An End to End Application of Deep Learning Models using PyTorch
As part of my learning skills, I have decided to learn PyTorch and the application of deep learning models using PyTorch. Here is when I had fortunately met Aakash and his team from Jovian.ml where they were teaching a course for free on PyTorch through online. The course was named as “Deep Learning with PyTorch: Zero to GANs”. During the 6-week-long course, we were trained from basic fundamentals and Feed forward neural networks to CNNs, transfer learning models and GANs. As part of the final course project, we were asked to choose any public dataset and apply all the learnings we learned. So I have decided to participate in a live hackathon conducted by AnalyticsVidhya. The competition link is HERE.
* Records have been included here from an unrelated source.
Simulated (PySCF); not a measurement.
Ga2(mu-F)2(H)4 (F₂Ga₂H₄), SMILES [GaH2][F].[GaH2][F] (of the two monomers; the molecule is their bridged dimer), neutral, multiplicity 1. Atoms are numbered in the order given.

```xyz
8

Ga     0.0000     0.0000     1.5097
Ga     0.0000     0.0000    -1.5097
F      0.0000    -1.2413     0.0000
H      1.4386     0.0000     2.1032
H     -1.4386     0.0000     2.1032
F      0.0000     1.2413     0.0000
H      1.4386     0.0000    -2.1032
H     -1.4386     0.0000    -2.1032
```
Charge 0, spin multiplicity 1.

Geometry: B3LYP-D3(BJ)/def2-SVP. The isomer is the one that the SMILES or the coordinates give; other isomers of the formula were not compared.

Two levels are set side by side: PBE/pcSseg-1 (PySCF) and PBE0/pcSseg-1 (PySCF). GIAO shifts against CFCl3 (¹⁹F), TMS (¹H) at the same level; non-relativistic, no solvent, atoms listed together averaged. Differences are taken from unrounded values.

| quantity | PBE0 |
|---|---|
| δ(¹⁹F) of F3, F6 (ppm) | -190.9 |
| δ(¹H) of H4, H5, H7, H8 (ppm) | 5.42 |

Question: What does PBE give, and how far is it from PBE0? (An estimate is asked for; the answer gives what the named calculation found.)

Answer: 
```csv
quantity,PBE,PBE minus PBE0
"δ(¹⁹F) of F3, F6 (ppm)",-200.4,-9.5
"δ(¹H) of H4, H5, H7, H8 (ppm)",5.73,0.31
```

Fatalities due to traffic delays of emergency vehicles such as ambulance & fire brigade is a huge problem. In daily life, we often see that emergency vehicles face difficulty in passing through traffic. So differentiating a vehicle into an emergency and non emergency category can be an important component in traffic monitoring as well as self drive car systems as reaching on time to their destination is critical for these services.
Develop a model on classifying vehicle images as either belonging to the emergency vehicle or non-emergency vehicle category.
The data we have is image data and we have a binary classification problem here.
- train.zip: contains 2 csvs and 1 folder containing image data
a) train.csv — [‘image_names’, ‘emergency_or_not’] contains the image name and correct class for 1646 (70%) train images
b)images — contains 2352 images for both train and test sets
2. test.csv: [‘image_names’] contains just the image names for the 706 (30%) test images
3. sample_submission.csv: [‘image_names’,’emergency_or_not’] contains the exact format for a valid submission (1 — For Emergency Vehicle, 0 — For Non Emergency Vehicle)
The evaluation metric for this competition is Accuracy.
Let us check each class counts.
We do not observe any class imbalance.
Some example images for each category class are plotted using matplotlib.
The images shown above are with class category “Emergency Vehicle”.
The images with class category “Non-Emergency Vehicles” are show below.
A modular class object is created where the task is to read the train csv file which has images list and its labels and applies any transformation if necessary.
This way we create two datasets for each of the train and test data as shown below.
Training and Validation Dataset
The training and validation dataset is split with 80:20 ratio and with a batch size of 32.
Once we have all the data preparation is done for each of the train/validation/test. Next we define the class “Net” as network model where we pass the CNN layers followed by some of the regularization layers like drop out, BatchNorm etc.
This is the base network class where we infer to when we call the model training.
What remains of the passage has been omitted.